Warning: This article contains full spoilers for Peacemaker Season 2’s final episode!

Peacemaker Season 2 just ended its eight-episode run on HBO Max with a major turning point in the life of John Cena’s aspiring do-gooder Christopher Smith. Creator James Gunn teased that the finale would lay the groundwork for 2027’s Man of Tomorrow movie. And Gunn seems to have made good on that promise, with the finale strongly hinting at which character will serve as the common enemy uniting Nicholas Hoult’s Lex Luthor and David Corenswet’s Superman. So why are we so unhappy with the big reveal?

Let’s break down why Peacemaker Season 2’s finale doesn’t quite gel with the rest of the DCU. We’ll also explore the other big revelations in this episode, like the debut of Checkmate and the planet Salvation. Here’s everything you need to know about the ending of Peacemaker Season 2.

Peacemaker Season 2: What’s the Deal With Rick Flag?

Everything seems to be going Chris’ way in the closing moments of “Full Nelson.” He and Jennifer Holland’s Emilia Harcourt finally have their big emotional breakthrough. Chris and the gang liberate a giant pile of cash and use it to open their own peacekeeping agency called Checkmate (more on that in a bit). Chris and Emilia even attend a Foxy Shazam concert, giving Gunn one last excuse to play Season 2’s earworm-y theme song.

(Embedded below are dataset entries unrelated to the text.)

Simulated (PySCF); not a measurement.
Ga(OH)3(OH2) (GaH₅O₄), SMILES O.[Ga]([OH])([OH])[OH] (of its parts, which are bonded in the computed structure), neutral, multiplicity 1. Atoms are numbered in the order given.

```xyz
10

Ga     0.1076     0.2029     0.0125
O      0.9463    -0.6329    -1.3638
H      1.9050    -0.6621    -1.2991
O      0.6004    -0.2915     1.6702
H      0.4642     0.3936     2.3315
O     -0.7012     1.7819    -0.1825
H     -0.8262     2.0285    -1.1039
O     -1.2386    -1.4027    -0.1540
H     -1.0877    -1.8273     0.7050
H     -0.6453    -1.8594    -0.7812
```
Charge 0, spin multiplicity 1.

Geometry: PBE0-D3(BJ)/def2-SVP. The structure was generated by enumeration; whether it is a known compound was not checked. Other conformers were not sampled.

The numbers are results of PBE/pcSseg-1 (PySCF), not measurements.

But fate has a different plan in store for Christopher Smith. No sooner does he win it all than it’s cruelly taken away from him by Flag and his ARGUS agents. “Full Nelson” ends with Chris being abducted and taken to an ARGUS black site facility. There, he’s promptly dumped into a world Flag has selected for his metahuman prison planet. Gunn confirmed at a press conference that it’s called Salvation (again, we’ll get to that in a little while). Flag banishes Chris in revenge for the death of his son, Joel Kinnaman’s Rick “Ricky” Flag, Jr, leaving Peacemaker marooned and weaponless in a land full of hungry monsters. And it sure sounds like he’s just the first of many planned prisoners.

Before getting into the comic book origins of Checkmate and Salvation, we really need to address the elephant in the room. What’s the deal with Rick Flag? Why has this character taken such a hard and sudden heel turn in Peacemaker Season 2?

The thing about Grillo’s character is that he was never portrayed in a particularly villainous light before now. From the start, he’s been the more level-headed, rule-abiding alternative to Viola Davis’ Amanda Waller. If outright calling him a hero is too much, Flag was certainly on the right side of the conflict in 2024’s Creature Commandos. The same goes for his small role in Superman, where he was clearly distrustful of Luthor.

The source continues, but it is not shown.